Traditional Quartet With a Modern BeatKim Duk-soo, creator of samulnori － a traditional percussive performing quartet - has long been credited with reviving public interest in Korean folk music.
Considered one of Korea's cultural icons, Mr. Kim and his band, Nanjang, will perform with a group of contemporary musicians including the jazz vocalist Woongsan on Munhwa Broadcasting Corporation's "Kim Duk-soo Special" program on Wednesday at 12:30 a.m.
Mr. Kim was born in 1952. By the age of five, he was touring with his father in a namsadang, a large group of wandering traditional musical entertainers. In the mid-1970s, Mr. Kim, Lee Gwang-soo, Choi Jong-shil and Kim Yong-bae revolutionized traditional music in Korea by taking the instruments and rhythms used in the centuries-old namsadang music and putting them in the hands of just four players on a stage. They forced the public to reassess the "farmers' music" in a more formal artistic arena.
The traditional instruments used in samulnori (literally, "four instruments playing") are called the changgo (hourglass-shaped drum), the buk (the barrel drum), the ching (large gong) and the kwaenggwari (small gong). Kwaenggwari players sometimes also twirl long white streamers attached to their hats in a dance called mogdolligi.
Mr. Kim has continued to breathe new life into old folk music forms. "His music can be put into the category of 'fusion music' in the sense that he has worked with musicians of many different genres, ranging from jazz to orchestral music," said Lee Yoo-ho, the director of MBC's program.
In 1989, samulnori met jazz when Mr. Kim released his first album with Red Sun, a group of American and European jazz musicians. He worked again with Red Sun on albums "Then Comes the White Tiger" (1993) and "A New Horizon" (1995). In 1997, Mr. Kim demolished a few more cultural boundaries when he released the album "Mr. Changgo" with a number of popular contemporary musicians including Shin Hye-chul, the leader of N.E.X.T., a Korean heavy metal band.
Mr. Kim's fans range from students to grandparents. "He has revitalized traditional music, which used to be seen as boring and repetitive," said Park Hyo-soon, a middle-aged woman. "Kim Duk-soo's samulnori is passionate, versatile and retains the old music's spirituality."

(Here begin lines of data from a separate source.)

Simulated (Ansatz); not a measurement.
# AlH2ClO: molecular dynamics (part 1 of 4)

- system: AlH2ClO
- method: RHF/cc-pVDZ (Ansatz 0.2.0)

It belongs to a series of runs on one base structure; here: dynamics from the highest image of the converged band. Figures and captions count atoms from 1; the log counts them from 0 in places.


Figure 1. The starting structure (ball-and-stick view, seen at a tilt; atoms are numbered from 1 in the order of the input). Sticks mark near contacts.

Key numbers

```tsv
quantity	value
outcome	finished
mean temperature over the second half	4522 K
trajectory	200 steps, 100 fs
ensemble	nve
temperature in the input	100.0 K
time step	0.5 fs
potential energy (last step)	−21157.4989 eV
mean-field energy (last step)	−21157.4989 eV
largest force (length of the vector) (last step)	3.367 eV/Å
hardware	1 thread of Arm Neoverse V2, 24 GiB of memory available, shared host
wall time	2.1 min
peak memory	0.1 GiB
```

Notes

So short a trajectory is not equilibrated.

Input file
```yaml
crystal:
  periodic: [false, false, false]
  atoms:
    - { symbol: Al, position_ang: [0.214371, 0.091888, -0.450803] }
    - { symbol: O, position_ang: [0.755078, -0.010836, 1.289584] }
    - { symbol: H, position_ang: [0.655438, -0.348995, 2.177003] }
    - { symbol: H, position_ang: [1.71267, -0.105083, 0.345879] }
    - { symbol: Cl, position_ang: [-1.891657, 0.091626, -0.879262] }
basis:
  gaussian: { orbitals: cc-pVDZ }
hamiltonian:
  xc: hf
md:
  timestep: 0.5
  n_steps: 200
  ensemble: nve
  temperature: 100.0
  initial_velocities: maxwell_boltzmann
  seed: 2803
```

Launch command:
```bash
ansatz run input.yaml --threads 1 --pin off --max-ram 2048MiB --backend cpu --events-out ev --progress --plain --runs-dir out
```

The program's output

And Mr. Kim's collaborations with musicians from around the world have resulted in increasing international interest in samulnori. "Thanks to his great efforts, samulnori has become a genre of international appeal, transcending cultural divisions," said Kwon Hyuk-rae, a member of a private samulnori club.
According to the Samsung Foundation of Culture, the rising numbers of samulnori fans around the world have prompted the formation of a samulnori network, which is called the "Samulnorian."